Hello to R/expss experts! This is a follow-up question to this one --> Complex tables with expss package.
I added subtotals to already complex tables using the excellent expss package, and it works well for most tasks (counts, proportions, means...). Yet, I found out statistical tests evaluation differ between one table without subtotals and the exact same with subtotals. @Gregory Demin, your knowledge would be greatly appreciated :)
An example to illustrate my words, using the infert dataset available in the datasets package:
example <- infert %>%
tab_significance_options(sig_level=0.2, keep="none", sig_labels=NULL, subtable_marks="greater", mode="append") %>%
tab_cols(total(), education) %>%
tab_cells(parity) %>%
# block for cases
tab_stat_cases(label="N", total_row_position="above", total_statistic="u_cases", total_label="TOTAL") %>%
tab_last_add_sig_labels() %>%
# block for percent statistic - Subtable tests
tab_stat_cpct(label="%Col.", total_row_position="above", total_statistic="u_cpct", total_label="TOTAL") %>%
tab_last_add_sig_labels() %>%
tab_last_sig_cpct(label="T.1", compare_type="subtable") %>%
# block for percent statistic - First column tests
tab_stat_cpct(label="T.2", total_row_position="above", total_statistic="u_cpct", total_label="TOTAL") %>%
tab_last_add_sig_labels() %>%
tab_last_sig_cpct(compare_type="first_column", mode="replace") %>%
tab_pivot(stat_position="inside_columns") %>%
# converts NA to zero
recode(as.criterion(is.numeric) & is.na ~ 0, TRUE ~ copy)

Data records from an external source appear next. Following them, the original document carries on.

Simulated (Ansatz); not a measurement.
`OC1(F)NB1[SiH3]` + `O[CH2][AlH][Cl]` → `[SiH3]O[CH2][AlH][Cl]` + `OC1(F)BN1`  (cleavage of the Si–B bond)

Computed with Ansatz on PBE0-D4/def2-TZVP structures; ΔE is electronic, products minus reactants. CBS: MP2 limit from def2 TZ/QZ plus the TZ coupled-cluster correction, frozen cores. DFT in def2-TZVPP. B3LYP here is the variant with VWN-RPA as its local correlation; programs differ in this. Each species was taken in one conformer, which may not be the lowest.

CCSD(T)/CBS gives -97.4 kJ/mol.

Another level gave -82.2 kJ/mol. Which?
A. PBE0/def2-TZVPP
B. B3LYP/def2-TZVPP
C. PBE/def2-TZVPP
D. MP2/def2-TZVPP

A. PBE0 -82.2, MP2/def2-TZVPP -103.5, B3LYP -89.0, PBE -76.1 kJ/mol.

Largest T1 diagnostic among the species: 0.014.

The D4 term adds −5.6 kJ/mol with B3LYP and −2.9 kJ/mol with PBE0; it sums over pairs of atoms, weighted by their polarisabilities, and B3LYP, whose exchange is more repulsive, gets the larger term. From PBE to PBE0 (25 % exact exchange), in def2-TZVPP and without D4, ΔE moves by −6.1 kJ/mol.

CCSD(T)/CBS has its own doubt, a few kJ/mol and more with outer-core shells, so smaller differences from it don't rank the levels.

example <- example[,-c(4,5)]
print(example)
Note: sig_level is very high (20%) to illustrate this specific issue, do not panic :) This is the starting point and I am fine with that. Then we only add the subtotals (line 5):
example2 <- infert %>%
tab_significance_options(sig_level=0.2, keep="none", sig_labels=NULL, subtable_marks="greater", mode="append") %>%
tab_cols(total(), education) %>%
tab_cells(parity) %>%
tab_subtotal_cells("#FIRST 3"=c(1,2,3),"#LAST 3"=c(4,5,6), position = "above") %>%
# block for cases
tab_stat_cases(label="N", total_row_position="above", total_statistic="u_cases", total_label="TOTAL") %>%
tab_last_add_sig_labels() %>%
# block for percent statistic - Subtable tests
tab_stat_cpct(label="%Col.", total_row_position="above", total_statistic="u_cpct", total_label="TOTAL") %>%
tab_last_add_sig_labels() %>%
tab_last_sig_cpct(label="T.1", compare_type="subtable") %>%
# block for percent statistic - First column tests
tab_stat_cpct(label="T.2", total_row_position="above", total_statistic="u_cpct", total_label="TOTAL") %>%
tab_last_add_sig_labels() %>%
tab_last_sig_cpct(compare_type="first_column", mode="replace") %>%
tab_pivot(stat_position="inside_columns") %>%
# converts NA to zero
recode(as.criterion(is.numeric) & is.na ~ 0, TRUE ~ copy)
example2 <- example2[,-c(4,5)]
print(example2)
I do not know what is happening, but the results of significance tests are not the same this time. Besides, I feel no significance test is calculated on the two subtotal rows. Any insight?